How many recipes do you get from the internet? How many do you search for from blogs such as mine, for instance? Does it matter to you if they have been tested before you head out to your local store to purchase ingredients and spend your well-earned money?
I do test every single recipe I publish: On this blog post, in my books, and in any and all of the articles I write for publication. As a recipe developer and food writer I take this extremely seriously. As I should. As you should too, because nothing is worse than to make a recipe from start to finish only to find out that it doesn't work. It is my responsibility to make sure that I've tested each recipe to the point where anyone can follow it as it is written and finish it with at least a modicum of success.
There is another reason why I take issue with people who write recipes and share them online without testing them and re-testing them first. And it's this: many people think they are not good cooks because recipes don't work out for them. That irks me. It's unfair because many times the recipes have failed them and not the other way around and because it causes many would-be-cooks to hang up their aprons and quit trying.
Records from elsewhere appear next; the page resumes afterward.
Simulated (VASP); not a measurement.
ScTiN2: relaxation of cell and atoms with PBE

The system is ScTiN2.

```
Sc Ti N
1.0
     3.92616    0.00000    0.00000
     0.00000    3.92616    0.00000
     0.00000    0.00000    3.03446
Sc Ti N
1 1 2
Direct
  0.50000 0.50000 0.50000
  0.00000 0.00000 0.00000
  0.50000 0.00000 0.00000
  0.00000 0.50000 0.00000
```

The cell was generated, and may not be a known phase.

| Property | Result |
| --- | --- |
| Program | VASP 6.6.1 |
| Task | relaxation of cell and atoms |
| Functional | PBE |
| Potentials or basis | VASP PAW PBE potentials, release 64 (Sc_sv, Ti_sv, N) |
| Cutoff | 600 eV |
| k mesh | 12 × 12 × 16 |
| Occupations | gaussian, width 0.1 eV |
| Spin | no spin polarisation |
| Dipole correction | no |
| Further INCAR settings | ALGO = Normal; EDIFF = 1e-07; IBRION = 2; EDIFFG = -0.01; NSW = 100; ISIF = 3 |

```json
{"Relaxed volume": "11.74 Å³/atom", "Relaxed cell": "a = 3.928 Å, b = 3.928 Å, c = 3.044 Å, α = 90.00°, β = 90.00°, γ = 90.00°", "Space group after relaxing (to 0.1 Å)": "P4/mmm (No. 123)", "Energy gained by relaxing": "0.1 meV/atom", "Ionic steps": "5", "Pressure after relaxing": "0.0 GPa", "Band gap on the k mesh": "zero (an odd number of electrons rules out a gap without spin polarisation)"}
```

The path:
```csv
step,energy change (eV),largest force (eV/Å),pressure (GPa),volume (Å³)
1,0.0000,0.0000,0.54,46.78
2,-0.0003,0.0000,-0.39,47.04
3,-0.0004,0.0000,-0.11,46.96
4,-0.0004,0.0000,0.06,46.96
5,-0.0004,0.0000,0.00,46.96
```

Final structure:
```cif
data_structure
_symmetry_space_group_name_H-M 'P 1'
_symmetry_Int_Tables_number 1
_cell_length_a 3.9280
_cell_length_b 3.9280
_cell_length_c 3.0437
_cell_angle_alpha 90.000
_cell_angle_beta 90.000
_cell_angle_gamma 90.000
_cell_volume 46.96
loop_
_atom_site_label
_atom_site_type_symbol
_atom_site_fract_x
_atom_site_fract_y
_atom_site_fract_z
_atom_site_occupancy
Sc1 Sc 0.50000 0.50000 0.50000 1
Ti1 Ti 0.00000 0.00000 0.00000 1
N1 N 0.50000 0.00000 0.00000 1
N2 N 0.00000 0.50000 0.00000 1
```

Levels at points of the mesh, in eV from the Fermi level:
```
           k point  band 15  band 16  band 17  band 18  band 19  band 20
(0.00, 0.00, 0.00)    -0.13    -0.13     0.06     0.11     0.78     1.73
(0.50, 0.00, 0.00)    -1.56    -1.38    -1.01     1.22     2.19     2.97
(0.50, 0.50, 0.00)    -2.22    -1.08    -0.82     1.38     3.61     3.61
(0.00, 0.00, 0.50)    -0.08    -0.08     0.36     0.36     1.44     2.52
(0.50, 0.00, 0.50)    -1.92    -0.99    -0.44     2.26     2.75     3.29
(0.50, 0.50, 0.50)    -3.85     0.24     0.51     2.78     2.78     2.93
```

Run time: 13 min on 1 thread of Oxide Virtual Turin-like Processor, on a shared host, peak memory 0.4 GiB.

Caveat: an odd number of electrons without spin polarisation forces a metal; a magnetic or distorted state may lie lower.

I have an on-and-off love affair with blogging (as witnessed by my long absences in between posts) and it's mostly due to the fact that I've become disenchanted with the fact that many of the recipes I see online are either lifted from published work (by someone other than the people posting them), or simply written nilly-willy without going through rigorous testing. The first, in my opinion, is theft (infringed copyright and lifting of someone else's written work); the second is irresponsible. Both are dishonest.
Here is the thing that stops many writers from testing their recipes: ingredients cost money. Unless publishers cover the cost of recipe-testing several times over until they've been tuned, it is a money-losing proposition for many who are just interested in exposure of any kind. And when it comes to online content, well honestly, most of it is unpaid work. There is no one but the person posting the recipe there to cover the bill.
In essence, you're gambling when you follow a recipe from the internet--for all you know, it's been vetted; but for all you know, it hasn't. It is up to you, the consumer, to decide whether or not recipe writers are to be trusted.
Granted, there are cooks who don't follow recipes, who take extreme liberties with recipes (and I don't mean substituting butter for oil, but rather going out on a far limb to try to reinvent a recipe without an iota of whether or not the ingredients can be interchangeable), and then guilt the recipe writer for their own culinary misadventures.
There are also cooks who make up their own recipes entirely during the process. Or cooks who decide that they can skip an entire cooking method and use a different one, only to be surprised at the dismal results. Nothing is wrong with any of these, as this is how all of us learn to cook at one point or another and how many new recipes are created (it's the trial and error way). However, those are not the fault of recipe creators.
True too, is the fact that beginner cooks serve themselves best by learning the basics first before moving on to more intricate dishes. However, once the basics are mastered, the road ahead should be made easier with properly tested recipes.
So does the fact that a recipe writer tests recipes before publishing matter to you? I only ask because it matters to me.